Most of us also fail to wonder about the infant’s name, given by an angel, a name linked to the holiest name in all of Scripture. For “Jesus,” a form of “Joshua,” means only this: Yahweh Saves. This time Yahweh would be present with his people not in the form of a burning bush but in the shape of a small child who later would provoke people to violence precisely because he echoed God’s self-revelation to Moses in the wilderness: “I tell you the truth, before Abraham was born, I AM!”

Though Christmas Day may still be a few weeks away, this is a perfect day to bow down before our faithful, covenant-keeping God, praising him for the gift of his only Son, Jesus, the One who reminds us still that Yahweh Saves.




God's Foolishness
Monday, December 3, 2007
One of the reasons I find the gospel so convincing is that it’s nothing I would have dreamed up. Think about what God did. He became a human baby, who like any other infant had to be fed, burped, and bathed. He allowed himself to get the flu, to be teased, to stub his toe like any other little kid. To be thought the illegitimate son of a teenage mother. To have for his main defense against an irate king a human father without an ounce of political pull. And that’s just the beginning.

The apostle Paul speaks of Christ’s crucifixion as “the foolishness of God.” But surely God’s foolishness began when he allowed his Son to be born in a stable and laid in a manger. In fact, the life of Jesus was nothing but divine foolishness at work, trumping human wisdom and exposing it as folly.

Today, as I think about Christmas approaching, I pray for the gift of childlike wonder - to recognize with awe what God has already done for me. I pray, too, for the grace to embrace God's "foolish-seeming" plan for my own life, confident that his foolishness is far better than the wisest of my thoughts.



Advent
Thursday, November 29, 2007
King Farouk of Egypt once wryly predicted the end of his reign, remarking that “in a few years there will be only five kings in the world — the king of England and the four kings in a pack of cards.” But Farouk, the last real king of Egypt, was leaving out the greatest King of all.

This year as Christmas approaches, I want to avoid making the same mistake. But what does Christmas have to do with acknowledging Jesus as King? In many churches throughout the world, Advent is observed as a season to prepare spiritually to celebrate Christ’s second coming as King, as well as his first coming as a baby in Bethlehem.

I want to make Advent a central part of our family’s celebration of Christmas. To do so, I have had to make some small, practical decisions.

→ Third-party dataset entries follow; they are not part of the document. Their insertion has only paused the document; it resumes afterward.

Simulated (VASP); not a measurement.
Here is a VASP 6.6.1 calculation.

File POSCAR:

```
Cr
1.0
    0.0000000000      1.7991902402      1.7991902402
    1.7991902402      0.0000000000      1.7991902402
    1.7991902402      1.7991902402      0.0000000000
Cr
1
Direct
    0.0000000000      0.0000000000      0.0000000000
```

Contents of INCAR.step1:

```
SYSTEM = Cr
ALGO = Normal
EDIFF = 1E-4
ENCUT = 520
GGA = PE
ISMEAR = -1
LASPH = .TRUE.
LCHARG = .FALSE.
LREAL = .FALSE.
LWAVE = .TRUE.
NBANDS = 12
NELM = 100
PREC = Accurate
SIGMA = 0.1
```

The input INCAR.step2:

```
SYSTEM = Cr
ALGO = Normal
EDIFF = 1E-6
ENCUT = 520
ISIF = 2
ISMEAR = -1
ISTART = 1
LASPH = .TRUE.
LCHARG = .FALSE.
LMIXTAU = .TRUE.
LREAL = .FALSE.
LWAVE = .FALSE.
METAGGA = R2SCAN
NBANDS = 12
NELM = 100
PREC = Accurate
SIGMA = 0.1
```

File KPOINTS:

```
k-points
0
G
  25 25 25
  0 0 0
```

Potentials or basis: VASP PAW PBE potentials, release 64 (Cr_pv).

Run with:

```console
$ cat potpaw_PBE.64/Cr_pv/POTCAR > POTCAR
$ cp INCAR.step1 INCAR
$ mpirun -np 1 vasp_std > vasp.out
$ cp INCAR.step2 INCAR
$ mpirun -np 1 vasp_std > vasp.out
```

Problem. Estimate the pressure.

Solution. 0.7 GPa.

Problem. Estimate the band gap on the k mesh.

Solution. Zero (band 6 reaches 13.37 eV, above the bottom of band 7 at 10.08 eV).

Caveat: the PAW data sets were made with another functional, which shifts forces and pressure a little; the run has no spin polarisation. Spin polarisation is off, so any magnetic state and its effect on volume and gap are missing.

A few years ago, I was surprised to learn that my grandparents never trimmed their tree until the night before Christmas. Apparently, it was a common practice back then. So that’s the first order of business. Resist the urge to decorate and party as though Christmas has arrived the day after Thanksgiving. No more nonstop Christmas music. No more franticness. In fact, I’m hoping this year to finish my Christmas shopping before Thanksgiving (check with me afterward to find out if I came close). That way the season has a chance to unfold in calmness.

Despite the protests of my children, who see everyone else’s decorations going up (this year they spotted a lighted Christmas tree in someone’s home two weeks before Thanksgiving!), I am determined that Advent will not become an endangered species in our house.

I am only allowing one concession, and it plays perfectly into my Advent scheme. I’m still planning to make the traditional candy house and then place it in a prominent spot in the living room. Fortunately my children have already learned the all-important rule: no eating — not one bite — until Christmas morning. So, a little more prayer, a little more self-restraint, a little more time to reflect on the goodness of God—these are the ingredients that very well could make this our best Christmas ever!




God's Provision
Wednesday, October 3, 2007
Lately, we’ve been hearing a lot about the subprime mortgage meltdown. It’s a subject that has made many ordinary people nervous about their financial condition. Coincidentally, this turmoil in the marketplace has coincided with my own investigation of the subject of God’s provision, an investigation I undertook because of my own need for understanding and because of work I am doing on a book that will focus on some of the more encouraging words of the Bible.

My study of the subject has led to an obvious conclusion: The Bible often ties provision to obedience. But, of course, none of us are ever perfectly obedient. We stumble, fail, and fall, and then we get up again. I began to wonder whether it might be possible to chart God’s provision based on one’s behavior. Could it be depicted like the rising and falling line of a graph tracking the stock market, for instance? Or is God’s provision something far steadier and more dependable? To use another metaphor, does this provision that Scripture speaks of operate more like a telephone connected to a landline where the signal is strong and steady or like a cell phone that only works when it’s in range of a tower? I was asking the question because recent circumstances had highlighted some of my own failures in the obedience department.

As I was thinking about God’s provision (and entertaining doubts about whether he would provide), I came across a story by Sharon Jeffus, a widow who talked about how disappointed she was when a particular relationship didn’t work out as she had hoped. One morning she found herself sitting in church. As she waited for the service to begin, her head was filled with thoughts that she later described as silly and childish:

‘God you hate me….you don’t care,’… Then a young man came and sat right in front of me and right on the back of his T-shirt were the words, ‘So you think I don’t love you.’ And a picture of Christ on the cross.

Like Sharon I, realized that I, too, am sometimes guilty of entertaining silly and childish thoughts about God. Maybe my priorities haven’t always been in perfect order. But God has never abandoned or condemned me, just as I would never abandon or condemn one of my own children because of something they have done. No, I realize, he has invested too much in me not to love me.

With this in mind, I keep praying, asking God to provide for what I and my children need. And the more I pray, the more I recognize how generously he is caring for us.

The process of learning to see God as my Provider continues. I am leaning on him more, withdrawing from him less. I am expecting him to take care of me even when I stumble, even when I don’t fully understand or want to face the nature of my needs—like the need for repentance, correction, and trust. I realize that God’s promised provision is conditional upon my obedience. But I also know that before I believed in him, Jesus provided for the greatest need of all—a way back to the Father who loves me. And he still provides a way back, even when I am tempted to think silly, childish thoughts about him.



"The antidote to fear is always trust. Only faith can cure our worst nightmares, and faith is a gift that is either fed by our obedience or starved by our disobedience."